Almost had a day off the other day.
When I showed up at 7:15, there was no electricity in the building. Only the emergency lights were on in the hallways. It was a very surreal atmosphere. Dark. Quiet. The few teachers I saw on my way to the main office were smiling, excited about a possible day without students, and crossing their fingers, hoping we'd be sent home, too.
An announcement from the principal ten minutes later: "ComEd has been called. We'll keep the students in the cafeteria and auditorium for a while and see what happens." No power means no classes, that's what happens, I thought. But ten minutes after that, full power was restored.
When students did show up later on, they had no idea. No idea that they almost had a day off. And no idea that their teachers would have been just as excited about it.
Something similar happened at a Northside high school last Friday, the day of the snowstorm. But their kids lucked out.

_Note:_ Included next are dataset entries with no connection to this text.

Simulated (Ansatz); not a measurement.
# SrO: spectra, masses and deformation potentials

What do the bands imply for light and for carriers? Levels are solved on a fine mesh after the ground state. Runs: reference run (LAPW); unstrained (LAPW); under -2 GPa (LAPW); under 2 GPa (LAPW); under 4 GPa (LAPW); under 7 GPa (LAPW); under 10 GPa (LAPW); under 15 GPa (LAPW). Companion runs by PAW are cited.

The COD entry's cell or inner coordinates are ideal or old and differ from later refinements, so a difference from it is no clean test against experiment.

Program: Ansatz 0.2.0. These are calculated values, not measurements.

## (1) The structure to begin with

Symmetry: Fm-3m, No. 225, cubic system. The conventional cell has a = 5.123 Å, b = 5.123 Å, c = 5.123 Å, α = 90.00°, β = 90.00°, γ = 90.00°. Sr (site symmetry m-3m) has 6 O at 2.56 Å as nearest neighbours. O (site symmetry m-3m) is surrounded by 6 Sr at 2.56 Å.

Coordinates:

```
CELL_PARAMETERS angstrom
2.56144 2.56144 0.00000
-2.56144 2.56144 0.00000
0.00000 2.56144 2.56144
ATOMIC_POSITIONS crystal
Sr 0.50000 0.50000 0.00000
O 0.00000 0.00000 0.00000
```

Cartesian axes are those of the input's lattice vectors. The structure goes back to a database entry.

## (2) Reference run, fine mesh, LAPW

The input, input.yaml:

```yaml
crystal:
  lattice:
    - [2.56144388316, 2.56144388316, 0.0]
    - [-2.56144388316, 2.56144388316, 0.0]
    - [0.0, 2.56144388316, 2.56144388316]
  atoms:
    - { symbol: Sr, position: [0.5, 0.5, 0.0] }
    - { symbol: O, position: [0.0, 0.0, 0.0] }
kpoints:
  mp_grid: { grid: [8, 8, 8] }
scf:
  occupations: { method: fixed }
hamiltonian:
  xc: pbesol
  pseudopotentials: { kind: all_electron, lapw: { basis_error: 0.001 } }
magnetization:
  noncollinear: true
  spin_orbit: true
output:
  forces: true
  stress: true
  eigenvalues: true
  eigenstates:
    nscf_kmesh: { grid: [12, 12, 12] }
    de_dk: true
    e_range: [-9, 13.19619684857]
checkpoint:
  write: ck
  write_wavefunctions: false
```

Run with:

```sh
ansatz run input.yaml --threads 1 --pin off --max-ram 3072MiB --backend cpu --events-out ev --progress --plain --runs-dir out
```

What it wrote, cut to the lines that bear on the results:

A friend who teaches there told it like this: "There was no power and we had the kids just waiting, not letting them go to their classes. At about 7:45 it was decided that school would be canceled, and kids started going home. A little after 8, some kids were still hanging out, waiting for rides, when the power came on. The kids that were still there scattered! You should have seen them run."
The teachers, obviously, had to stick around and had an in-service day. For me, that would've been torture. I'll take a day with students over a day of meetings any day. In fact, if they announced a surprise in-service day, I'd be the one running from the building.